Serverless Best Practices
Within the community we’ve been debating the best practices for many years, but there are a few that have been relatively accepted for most of that time.
Most serverless practitioners who subscribe to these practices work at scale. The promise of serverless plays out mostly at both high scale and bursty workloads rather than at a relatively low level, so a lot of these best practices come from the scale angle e.g. Nordstrom in retail and iRobot in IoT. If you’re not aiming to scale that far, then you can probably get away without following these best practices anyway.
And remember that best practices are not “the only practices”. Best practices rely on a set of underlying assumptions. If those assumptions don’t fit your use case, then those best practices may not fit.
My main assumption is that everybody is building their application to be able to run at scale (even if it never ends up being run at scale).
So these are my best practices as I see them.
Each function should do only one thing
It’s about function error and scaling isolation.
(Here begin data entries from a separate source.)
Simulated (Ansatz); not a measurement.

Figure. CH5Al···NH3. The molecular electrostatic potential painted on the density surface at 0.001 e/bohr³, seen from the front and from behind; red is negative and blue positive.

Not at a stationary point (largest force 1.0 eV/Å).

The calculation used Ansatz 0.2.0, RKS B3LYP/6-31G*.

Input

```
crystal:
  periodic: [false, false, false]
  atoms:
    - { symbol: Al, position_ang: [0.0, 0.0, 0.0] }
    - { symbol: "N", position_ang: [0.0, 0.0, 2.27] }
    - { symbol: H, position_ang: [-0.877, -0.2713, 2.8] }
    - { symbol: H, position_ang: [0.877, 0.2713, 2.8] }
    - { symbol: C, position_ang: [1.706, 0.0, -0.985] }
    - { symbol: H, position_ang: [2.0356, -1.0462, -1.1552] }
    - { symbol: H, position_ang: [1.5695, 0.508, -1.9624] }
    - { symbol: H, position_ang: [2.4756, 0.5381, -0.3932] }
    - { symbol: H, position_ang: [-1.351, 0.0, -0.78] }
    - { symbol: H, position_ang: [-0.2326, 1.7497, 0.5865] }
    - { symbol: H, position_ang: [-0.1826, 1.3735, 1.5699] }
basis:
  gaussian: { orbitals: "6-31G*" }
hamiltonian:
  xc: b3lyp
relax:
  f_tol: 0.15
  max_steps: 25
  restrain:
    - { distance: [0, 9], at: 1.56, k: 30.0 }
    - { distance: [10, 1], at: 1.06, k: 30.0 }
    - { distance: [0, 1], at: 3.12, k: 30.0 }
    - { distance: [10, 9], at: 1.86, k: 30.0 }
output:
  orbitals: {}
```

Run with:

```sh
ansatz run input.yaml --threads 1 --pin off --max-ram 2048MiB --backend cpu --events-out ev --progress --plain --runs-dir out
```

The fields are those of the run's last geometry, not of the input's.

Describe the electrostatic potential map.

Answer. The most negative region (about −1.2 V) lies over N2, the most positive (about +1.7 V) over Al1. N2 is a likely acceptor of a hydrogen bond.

Putting it another way, if you use a switch statement in your function, you’re probably doing it wrong.
A lot of tutorials and frameworks work on the basis of a big monolithic function behind a single proxy route and use switch statements. I dislike this pattern. It doesn’t scale well, and tends to make large and complex functions.
The problem with one/a few functions running your entire app, is that when you scale you end up scaling your entire application, rather than scaling the specific element.
If you have one part of your web application that gets 1 million calls, and another that gets 1 thousand calls, you have to optimise your function for the million, whilst including all the code for the thousand. That’s a waste, and you can’t easily optimise for the thousand. Separate them out. There’s so much value in that.
Functions don’t call other functions
Functions calling other functions is an anti-pattern.
There are a very few edge cases where this is a valid pattern, but they are not easily broken down.
Basically, don’t do it. You simply double your cost, and make debugging more complex and remove the value of the isolation of your functions.
Functions should push data to a data store or queue, which should trigger another function if more work is needed.
Use as few libraries in your functions as possible (preferably zero)
This one seems obvious to me.
Functions have cold starts (when a function is started for the first time) and warm starts (it’s been started, and is ready to be executed from the warm pool). Cold starts are impacted by a number of things, but the size of the zip file (or however the code is uploaded) is a part of it. Also, the number of libraries that need to be instantiated.
The more code you have, the slower it is to cold start.
The more libraries that need instantiating, the slower it is to cold start.
As an example, Java is a brilliantly performant language on a warm start on some platforms. But if you use lots of libraries, you can find it taking many many seconds to cold start. You almost certainly don’t need them and cold start performance will hinder not just on starting up but on scaling too.
As another point I’m a big believer in developers only using libraries when necessary and that means starting with none, and ending with none unless I can’t build what’s needed without one.
Things like express are built for servers, and serverless applications do not need all the elements in there. So why introduce all the code and dependencies? Why bring in superfluous code? It’s not just something that will never get run, but it could introduce a security risk.
There are so many reasons for this being a best practice. Of course, if there is a library that you have tested, know and trust, then absolutely bring it in, but the key element there is testing, knowing and trusting the code. Following a tutorial, is not the same thing.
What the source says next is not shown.